Tuesday, July 07, 2015

The Emerging Bitcoin Governance Regime...

As someone long immersed in the study of Internet governance, I often find it striking how similar the discussions and activities are surrounding another supposedly "ungovernable" phenomenon...  Bitcoins and alternative cryptocurrencies.

The Bitcoin system, like the Internet, has a highly decentralized architecture, and this is by design.  But also similar to the Internet, being decentralized is not the same thing as being in a state of anarchy.  Certain clearly identifiable stakeholders have influence in shaping Bitcoin's usage and development, and others even have a demonstrable authority to constrain or enable behavior with intentional effects.

The open source model has a long-established tradition of decisions being made by "rough consensus".  With Bitcoins, there are three different types of consensus that are all necessary - consensus about rules, consensus about history, and consensus that coins have value.  Because the blockchain at the heart of Bitcoin is based so strongly on distributed copies of transaction histories, any new changes to the system must acquire a rough consensus among the Bitcoin community in order for the new changes to be adopted by others and interoperable with the rest of the currency system.

The rough consensus model, then, is the primary way in which decisions get made regarding the technology.  Policies are built into the code itself.

However, human beings play a large role as well.  Bitcoin Core is software licensed under the MIT open source license, and is the de-facto rulebook of Bitcoin.  So the question for Political Scientists is:  Who exactly is writing the rulebook?

Officially, anyone can contribute new rules, or ideas for technical improvements, via "pull requests" to Bitcoin Core.  Anyone can formally submit a new Bitcoin Improvement Proposal (BIP) and advocate for their proposal to be adopted, which occurs when it gets published in the numbered Bitcoin Improvement Proposal series.

In reality, there are a small handful of individuals who have far more policymaking authority than others.  There are currently five developers who maintain Bitcoin Core:  Gavin Andresen, Jeff Garzik, Gregory Maxwell, Wladimir J. van der Laan, and Pieter Wuille.  These are the people who "hold the pen" of the Bitcoin rulebook.  Any rule changes that they make to the code will get shipped in Bitcoin Core and will be followed by default.

Beyond the Core developers, formal institutions have begun to play a larger role in Bitcoin governance as well.  The Bitcoin Foundation is a nonprofit founded in 2012 whose main roles are 1) to help fund the Core developers out of the Foundation's assets, and 2) to act as "the voice of Bitcoin" while engaged in lobbying national governments around the world who increasingly seek to regulate Bitcoin activity.  Some of the Bitcoin Foundation's board members have been involved with criminal and/or financial troubles, and it remains an open question to what extent the Bitcoin Foundation actually represents the Bitcoin community at-large.

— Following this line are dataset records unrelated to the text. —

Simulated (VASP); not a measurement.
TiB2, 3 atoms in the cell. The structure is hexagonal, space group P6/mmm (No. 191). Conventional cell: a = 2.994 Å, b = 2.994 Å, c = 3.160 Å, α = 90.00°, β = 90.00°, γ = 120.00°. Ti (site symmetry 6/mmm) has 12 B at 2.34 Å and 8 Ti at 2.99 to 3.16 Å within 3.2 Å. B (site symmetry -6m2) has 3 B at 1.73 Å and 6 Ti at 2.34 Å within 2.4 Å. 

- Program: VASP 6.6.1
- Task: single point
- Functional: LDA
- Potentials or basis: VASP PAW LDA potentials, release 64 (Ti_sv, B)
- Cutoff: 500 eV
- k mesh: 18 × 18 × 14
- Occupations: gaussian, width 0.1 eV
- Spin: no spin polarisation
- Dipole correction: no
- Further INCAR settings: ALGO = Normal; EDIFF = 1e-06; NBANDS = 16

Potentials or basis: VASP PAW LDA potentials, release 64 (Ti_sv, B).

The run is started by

All of which serves to illustrate just how much governance has already emerged in this supposedly "ungovernable" space.  Just as how the Internet's protocols, or "rules", are governed by the rough consensus model led by institutions like ISOC and the W3C, Bitcoin also has a clearly identifiable governance regime which makes decisions based on the rough consensus model, whose rulebook is the Bitcoin Core, and its rules are written by its five Core developers.  And although the role of formal institutions like the Bitcoin Foundation is still unclear, they are quickly becoming recognized as an integral part of the governance equation going forward.

The bottom line is that, even in decentralized systems, rules are needed just to ensure basic functionality.  And where there are rules, there are rule-makers. 

Meet the new boss, same as the old boss.